The mass exodus of minority Hindus from Pakistan, particularly from Sindh Province, has stirred the lethargic and ignorant government authorities who had otherwise kept quiet over the security concerns of the Hindu community. A significant number of families of Pakistan’s Hindu community reportedly have started migrating to the neighboring country of India because of forced conversions, extortion and kidnappings for ransom.

Hindus, whose sizeable population lives in all the districts of Sindh, have been facing continued incidences of violence, compelling them to live under the dark shadows of insecurity. The trend has now continued for many years. However, the recent spur of events has given impetus to the unfortunate trend of forcing the indigenous dwellers to abandon their motherland.

The current wave of migration began with the backdrop of the abduction of a 14-year-old Hindu girl, Manisha, in the town of Jacobabad of Sindh on Aug. 7, 2012, that generated fear of her being converted.

The aftermath of this incident has witnessed the sudden mass departure of Hindus from different parts of Sindh and Baluchistan Province to India with some families rejecting the idea of permanent settlement and others sticking to the widely reported aim to migrate to India for the rest of their lives. It is of utmost significance to look into the issues to analyze the myth and reality behind Hindus abandoning Sindh.

Eashwar Lal, president of the Pakistan Hindu Panchayat (PHP) in Sukker Division and Sukker District, however, categorically states that Hindus migrating to India in significant numbers are going due to the forced conversion of their girls, kidnappings and the waning law and order situation for Hindus, especially in Sindh.

“Our girls and women are not safe here,” Lal repeatedly claims. “We do not want to abandon Sindh, but the continuous onslaught on us and our women by the criminal elements and indifference towards our issues from law enforcement agencies and political representatives have pushed us to the wall to take these steps.”
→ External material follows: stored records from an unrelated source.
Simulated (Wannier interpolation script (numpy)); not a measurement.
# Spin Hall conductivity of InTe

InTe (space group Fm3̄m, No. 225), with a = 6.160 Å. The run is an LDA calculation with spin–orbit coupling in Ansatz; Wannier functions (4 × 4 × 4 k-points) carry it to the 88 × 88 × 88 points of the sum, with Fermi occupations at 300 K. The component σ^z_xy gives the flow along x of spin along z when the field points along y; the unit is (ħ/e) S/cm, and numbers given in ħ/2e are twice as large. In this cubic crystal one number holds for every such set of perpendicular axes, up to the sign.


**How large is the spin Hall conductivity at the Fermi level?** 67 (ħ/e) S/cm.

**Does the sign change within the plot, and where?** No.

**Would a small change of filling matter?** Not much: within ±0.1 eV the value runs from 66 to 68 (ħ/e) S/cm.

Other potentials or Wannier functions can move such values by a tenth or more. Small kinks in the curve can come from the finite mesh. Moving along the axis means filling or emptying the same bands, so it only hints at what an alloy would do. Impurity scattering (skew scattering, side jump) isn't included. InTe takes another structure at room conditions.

At the time of independence in 1947, Hindus constituted about 15 percent of Sindh’s population, which has been reduced to about 6.5 percent as indicated by the 1998 census.

The local landlords-cum-politicians and the police have been blamed for their nefarious character of patronizing extortionists and criminals and other elements that carry out kidnappings of girls, resulting in forced conversions, ransoms and extortion.

“The police and local politicians have turned a deaf ear to our grievances; and due to that, criminal elements are at large,” explains Lal.

He says that the Hindu community in different districts of Sindh have informed the police and district administration of the growing incidences of kidnappings and forced conversions of their girls, extortion and kidnappings for ransom but to no avail.
He also lamented about the Hindu parliamentarians, saying they are not representatives of the Hindu people but have been imposed by the political parties on them against their will.

After events began unfolding in quick succession, the interior minister of Pakistan barred Hindus from crossing the border, which resulted in a further public outcry from civil society. The president of Pakistan, Asif Ali Zardari, then constituted a two-member committee, comprised of Sen. Mola Bux Chandio and Sen. Hari Ram, to look into the matter and submit an initial report to him.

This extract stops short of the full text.